Quirky and Loving It: Strange Things Single Girls Love To Do When They’re Alone
Have you ever been doing something and thought, “Now this is why I’m single”? Nah. It’s not. It’s just what you do, because you happen to already be single. Everybody does some pretty quirky things when they have nobody to impress! Like these.
Look at your doppelgangers
You’ve been told you look like Angelina Jolie, so when you’re bored, late at night with bad TV on, you pull up Google images of Angelina, and line them up next to photos of yourself, enjoying the similarities.
Practice your smile
Those casually snapped photos from the bar end up where plenty of potential suitors see them! You need to know just how far to stretch those cheeks so your teeth look pretty but your eyes don’t look wrinkly, right? We all practice our smiles in front of the mirror for Facebook photo ops.
Drinking straight from the bottle
There’s something deliciously defiant about just sticking a straw in a bottle of wine and popping in a movie, isn’t there? It’s a way only a single person could enjoy a bottle of wine, so why not indulge?
Unless you worked out in them, your socks can handle a little day of shopping in a pair of stiletto boots. If they won’t stink up the drawer, they can go back in.

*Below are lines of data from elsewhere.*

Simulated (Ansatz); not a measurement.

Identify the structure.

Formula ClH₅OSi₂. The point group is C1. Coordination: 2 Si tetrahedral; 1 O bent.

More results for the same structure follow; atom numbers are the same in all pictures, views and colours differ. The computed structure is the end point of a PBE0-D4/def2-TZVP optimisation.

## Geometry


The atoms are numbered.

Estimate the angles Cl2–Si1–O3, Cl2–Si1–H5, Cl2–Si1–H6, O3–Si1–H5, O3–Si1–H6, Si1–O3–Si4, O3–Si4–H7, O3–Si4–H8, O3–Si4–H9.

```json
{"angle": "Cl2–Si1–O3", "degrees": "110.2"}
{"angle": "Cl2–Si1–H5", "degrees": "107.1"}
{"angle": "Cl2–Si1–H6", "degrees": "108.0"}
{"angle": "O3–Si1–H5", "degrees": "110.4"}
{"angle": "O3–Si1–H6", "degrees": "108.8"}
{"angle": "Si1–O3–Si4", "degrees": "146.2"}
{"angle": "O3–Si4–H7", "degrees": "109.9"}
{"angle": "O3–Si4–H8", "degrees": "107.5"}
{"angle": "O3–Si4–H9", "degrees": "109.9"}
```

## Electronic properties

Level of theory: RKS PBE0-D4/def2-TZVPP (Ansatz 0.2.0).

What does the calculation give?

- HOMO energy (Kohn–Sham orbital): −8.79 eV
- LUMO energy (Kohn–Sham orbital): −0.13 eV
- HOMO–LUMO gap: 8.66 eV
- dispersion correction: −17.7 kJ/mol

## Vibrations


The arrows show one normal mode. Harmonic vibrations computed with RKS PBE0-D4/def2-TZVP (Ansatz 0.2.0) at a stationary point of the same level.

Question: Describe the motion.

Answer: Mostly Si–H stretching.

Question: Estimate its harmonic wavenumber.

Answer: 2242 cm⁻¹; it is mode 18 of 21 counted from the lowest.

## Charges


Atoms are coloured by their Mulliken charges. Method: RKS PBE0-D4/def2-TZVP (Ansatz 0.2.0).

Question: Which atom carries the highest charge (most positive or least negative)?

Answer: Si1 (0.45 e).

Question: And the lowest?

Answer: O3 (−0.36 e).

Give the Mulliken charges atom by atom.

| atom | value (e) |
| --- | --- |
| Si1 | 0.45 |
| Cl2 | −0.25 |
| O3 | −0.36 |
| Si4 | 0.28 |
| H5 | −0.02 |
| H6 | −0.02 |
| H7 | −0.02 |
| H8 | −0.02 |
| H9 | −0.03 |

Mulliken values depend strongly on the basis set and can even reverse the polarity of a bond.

Getting to second base on yourself
Sit alone long enough and you start to understand what it is men like so much about these squishy balls attached to our chests. They are warm, soft and give in to our touch like pudding in a balloon. And hey, temperature travels through the extremities; it’s important to keep those hands warm…
Watch Adult Videos
It’s not just for guys, or for hypersexual women. Perfectly normal, demure, even elegant women like Adult Videos. And sometimes weird, freaky Adult Videos. It doesn’t make you a freak, though.
Put on a giant t-shirt to eat a lot
You can enjoy your Friday night binge a lot more if you don’t have to watch your belly bloat with every Kettle Chip, right? Sometimes, you just want to let it all hang loose, and eat your favorite foods.
Hairy legs in the winter
I mean really, really hairy to the point where they’d slow you down if you were a swimmer. Hairy to the point that people would think you were stranded on an island for a couple months. Hey, nobody is touching them and it’s legging season. Who cares?
Make fun of it all you want, most women eventually crave to know what all the fuss is about with those sparkly blood-suckers. And most of the movies are available online. Nobody has to know…
Braless until necessary
Particularly when winter comes around, who can really tell if there is a bra under that jacket under that sweater under that camisole? Heck, if the material is thick enough and the fit is right, you can even pull off the bra-less look with a regular t-shirt. You’re just running to the store, right? Nobody is going to say anything about your headlights in the freezer section, right? Okay, maybe this one gets a bit out of control…but it doesn’t make it any less true.
Try on your super slory clothes
The clothes that you could never wear out without your friends denying they know you and somebody accidentally propositioning you—you know you like to see your body in those clothes. Sometimes, a woman just wants to see how her butt looks in an obscenely tight pair of pants, or how her boobs look in a top that plunges to her belly button. We don’t diet and work out to never even see our own figure in slory clothes!
Wear hideous underwear
Underwear that has holes in it, that you’ve had for five years, that have faded period stains on them, that are droopy on the butt, that you have to roll over at the top. When you’re a single girl with nobody seeing you in your underwear, throwing away a perfectly clean pair is just a waste!
Minimize hair washes
Nobody is running their fingers through your hair, or sleeping with their nose close to it. If you find the right balance, greasy hair can just look like shiny hair, and is much more manageable when styling. Cutting hair washes in half can save you a full two hours a week. Two hours you could be spending watching Twilight!
Painting over last night’s makeup
Just brush off the eyeliner crumbles under your eyes and you basically have that smoky-eye, just-had-sex look. Why ruin it by washing off your makeup? Just touch up the mascara, slap on some tinted chap stick and you’re ready for a day out.
Look at people that got fat on Facebook
Humans are inherently curious creatures. We love to know how others are doing. More importantly, how they compare to us. Admit it: you like to look up the old high school classmates you heard put on a lot of weight, or got a bad nose job.